Botswana ‘Poaching spree’ rattles Kenyan conservationists

A Jumbo feeding at Chobe National Park, PHOTO ;file

Mombasa, KENYA: Wildlife conservationists in Kenya have been rattled by reports stating that not less than 90 elephants in Botswana have been killed by poachers over the past few months.

The reports were first raised by Elephants Without borders – EWB, a wildlife and natural resources conservation organization that is currently conducting an ariel survey of elephants at the Okavango Delta where most of the dead elephants were allegedly spotted with their tusks and in some cases trunks missing.

Despite the Botswana government rubbishing the reports conservations all over the world have expressed concerns  as  Botswana is  considered the remaining population of endangered African elephants.

Speaking to Baraka FM Patricia Awori the director of Pan African Wildlife  said it was worrying to report a case of suspected poaching in a country considered a model in wildlife conservation.

Botswana government denies poaching spree took place

“It attracts a universal reaction to know that the elephant killing has happened in a sanctuary with largest population in Africa where they have never been cases of poaching before,” Awori said.

While rubbishing the claims the Botswana government called out the conservationists who had blown the whistle  saying they were ‘Giving a false impression that they love Botswana wildlife more than the people’.

However Amboseli based  organization the Elephant trust said that they had no reason to doubt the claims made by Elephants without Borders.

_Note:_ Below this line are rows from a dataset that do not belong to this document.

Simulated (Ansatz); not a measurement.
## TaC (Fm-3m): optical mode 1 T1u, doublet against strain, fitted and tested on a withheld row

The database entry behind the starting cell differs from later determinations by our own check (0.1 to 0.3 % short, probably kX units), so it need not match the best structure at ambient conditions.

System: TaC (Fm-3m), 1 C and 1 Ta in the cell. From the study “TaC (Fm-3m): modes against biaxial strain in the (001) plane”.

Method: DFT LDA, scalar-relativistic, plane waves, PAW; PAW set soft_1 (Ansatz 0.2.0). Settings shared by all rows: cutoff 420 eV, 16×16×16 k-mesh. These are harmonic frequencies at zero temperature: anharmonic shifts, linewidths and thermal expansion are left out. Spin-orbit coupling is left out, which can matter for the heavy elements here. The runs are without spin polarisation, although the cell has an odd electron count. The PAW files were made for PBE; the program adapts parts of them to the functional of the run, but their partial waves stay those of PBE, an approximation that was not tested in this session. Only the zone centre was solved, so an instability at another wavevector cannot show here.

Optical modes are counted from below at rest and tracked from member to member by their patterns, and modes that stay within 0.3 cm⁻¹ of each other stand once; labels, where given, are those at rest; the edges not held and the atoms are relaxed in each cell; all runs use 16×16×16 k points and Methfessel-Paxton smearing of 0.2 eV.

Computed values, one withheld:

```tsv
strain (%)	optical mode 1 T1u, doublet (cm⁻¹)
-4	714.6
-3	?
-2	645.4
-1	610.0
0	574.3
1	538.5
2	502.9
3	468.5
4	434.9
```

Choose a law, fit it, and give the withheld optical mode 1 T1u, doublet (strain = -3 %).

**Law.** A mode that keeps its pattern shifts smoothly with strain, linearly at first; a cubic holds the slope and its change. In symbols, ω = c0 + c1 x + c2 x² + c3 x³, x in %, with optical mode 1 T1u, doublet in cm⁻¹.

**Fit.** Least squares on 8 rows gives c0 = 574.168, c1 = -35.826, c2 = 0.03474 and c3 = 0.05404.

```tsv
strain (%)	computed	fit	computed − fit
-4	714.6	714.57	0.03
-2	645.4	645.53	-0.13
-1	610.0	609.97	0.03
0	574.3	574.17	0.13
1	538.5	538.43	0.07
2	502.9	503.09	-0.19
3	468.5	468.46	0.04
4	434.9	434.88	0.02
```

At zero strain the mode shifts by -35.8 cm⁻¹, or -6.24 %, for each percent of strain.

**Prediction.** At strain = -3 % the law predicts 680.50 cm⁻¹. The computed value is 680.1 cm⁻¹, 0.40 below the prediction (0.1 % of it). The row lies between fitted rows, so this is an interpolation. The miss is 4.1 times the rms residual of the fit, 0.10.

“We at ATE are devastated to hear about the elephant poaching in Botswana, which has long been a refuge for elephants. They have lived in safety for decades and now their lives are being shattered. We support the work of Michael Chase and Elephants Without Borders,” tweeted Elephant Trust.

The reports come a few months after US president Donald Trump lifted  a ban on importing elephant trophies  hunted from Botswana, Namibia , Zimbabwe, Zambia, Tanzania and  South Africa sparking outrage from the former Botswana President Seretse Ian Khama who accused trump of encouraging poaching by allowing import of trophies from a country where trophy hunting is illegal in the first place.

Wildlife protection in Botswana is a function of the country’s army,the Botswana Defense Forces which has a shoot to kill order for poachers.

However, President Mokgweetsi Masisi who took office in April 2018 ordered the Wildlife protection unit of the army to be disarmed .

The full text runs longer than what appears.